Flush
Chavez hopes to bolster anti-US coalition in Latin America
By
Victor Flores
AFP
CARACAS
Petroleumworld.com 01 10 07
In the course of a week, Venezuela's firebrand President Hugo Chavez
will be sworn in for a new term, followed by leftist allies Daniel Ortega
in Nicaragua and Rafael Correa in Ecuador whom he hopes will form an
anti-US axis of the left.
Flush with petrodollars that allow him to court allies with attractive
cooperation deals, the leftist-populist Chavez is convinced he can lock
in Managua and Quito as new members of the alliance he already has formed
with Cuba, the Americas' only communist-ruled country, and Bolivia.
"On January 15, (Ecuador's) Rafael Correa takes power, a socialist
who has declared himself Bolivarian (sympathetic to Chavez's government);
I have spoken with him and we have many common interests particularly
on oil," Chavez said recently.
Chavez also sees the return of Ortega and his Sandinista Front -- after
almost 17 years in opposition -- as "a great development."
While Chavez views the former Marxist as an ally, Ortega has taken a
more conciliatory tone with the United States, the IMF and foreign investors.
The Venezuelan president, a former paratrooper who has clashed with
his country's former political class, was reelected December 3 for a
2007-2013 term. He has called for expanding Venezuelan-style socialism,
citing Marxist-Leninist principles and Christian ideas as inspirations.
Chavez has touted to allies a bevy of massive development and cooperation
projects: a Bank of the South, Gas Pipeline of the South, Petrosur and
Petrocaribe, the regional TV network Telesur and social programs he
deems worthy of emulation, in literacy, housing, and health care.
And Chavez no doubt would like to see allies follow his lead on tough
talk on the economic front, though the reality is often a long way from
the posturing.
Chavez for example often threatens to cut off oil supplies to the United
States but never has actually done it.
In the coming years, "I imagine (US-Venezuelan) relations will
still be strained on the political front, yet trade and sale of the
petroleum will continue, as before," said Michael Shifter of the
Inter-American Dialogue in Washington.
Indeed, many analysts are quick to point out that Ecuador and Nicaragua
are likely to welcome Venezuelan cooperation, but cannot afford to run
roughshod over their economic ties with the United States.
"More (Venezuelan) economic cooperation (with Managua and Quito)
does not mean a radical shift in their ties to the US," said Peter
DeShazo, director of the Americas program at the Center for Strategic
and International Studies in Washington.
Ortega and Correa "are going to take their economic and other relationships
with the US very much into consideration," he said.
But Chavez's confrontational style with the United States, and his political
and economic changes in the name of socialism, look likely to intensify.

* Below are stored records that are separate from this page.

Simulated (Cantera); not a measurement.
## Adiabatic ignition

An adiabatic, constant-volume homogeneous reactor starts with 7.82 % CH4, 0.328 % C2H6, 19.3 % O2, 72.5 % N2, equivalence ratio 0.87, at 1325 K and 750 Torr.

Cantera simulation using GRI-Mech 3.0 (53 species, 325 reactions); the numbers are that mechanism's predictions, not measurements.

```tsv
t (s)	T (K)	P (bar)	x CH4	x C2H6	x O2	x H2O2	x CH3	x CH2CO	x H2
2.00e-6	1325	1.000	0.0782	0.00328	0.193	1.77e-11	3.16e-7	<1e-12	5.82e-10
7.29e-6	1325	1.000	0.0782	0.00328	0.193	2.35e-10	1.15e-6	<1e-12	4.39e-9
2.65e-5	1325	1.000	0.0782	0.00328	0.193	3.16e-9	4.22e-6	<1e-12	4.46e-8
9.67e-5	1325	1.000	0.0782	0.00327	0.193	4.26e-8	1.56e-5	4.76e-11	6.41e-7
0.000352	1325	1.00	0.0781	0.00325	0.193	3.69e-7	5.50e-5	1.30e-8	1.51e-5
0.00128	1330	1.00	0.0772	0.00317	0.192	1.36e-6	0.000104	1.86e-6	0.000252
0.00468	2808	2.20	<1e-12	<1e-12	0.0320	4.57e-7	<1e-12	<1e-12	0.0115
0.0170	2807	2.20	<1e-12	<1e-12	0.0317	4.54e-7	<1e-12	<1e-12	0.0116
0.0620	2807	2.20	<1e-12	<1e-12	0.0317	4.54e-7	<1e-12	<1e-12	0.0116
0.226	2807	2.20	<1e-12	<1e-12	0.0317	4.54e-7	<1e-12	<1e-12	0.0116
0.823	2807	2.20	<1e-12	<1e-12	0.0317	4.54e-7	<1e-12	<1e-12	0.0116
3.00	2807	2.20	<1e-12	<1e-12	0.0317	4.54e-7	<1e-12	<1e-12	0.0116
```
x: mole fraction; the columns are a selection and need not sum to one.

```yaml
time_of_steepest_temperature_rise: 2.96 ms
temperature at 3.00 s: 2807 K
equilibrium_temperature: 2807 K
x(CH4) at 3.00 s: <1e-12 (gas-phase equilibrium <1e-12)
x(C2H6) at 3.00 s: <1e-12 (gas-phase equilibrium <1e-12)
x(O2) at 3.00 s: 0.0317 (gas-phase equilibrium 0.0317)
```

Chavez said Monday he would ask the legislature to approve the "mother
of all revolutionary laws" giving him the power to nationalize
the power and telephone sectors.
The proposed legislation would also allow Chavez to end foreign control
of refineries of heavy crude from the Orinoco region in the east, he
said.
"In the Orinoco region ... international companies control and
dominate the refining processes of heavy crude," Chavez said at
the swearing in of the cabinet for his new government's six-year term.
"That has to be passed on to Venezuela," he added without
giving further details of the reform he intends for Venezela's chief
revenue-making sector.
Venezuela, which produces mostly heavy crude, relies on foreign companies,
mainly from the United States, to refine much of its oil.
Chavez also announced a "deep reform" of the constitution
in order to create the "Socialist Republic of Venezuela" to
replace the current official name, The Bolivarian Republic of Venezuela,
established in the 1999 constitution.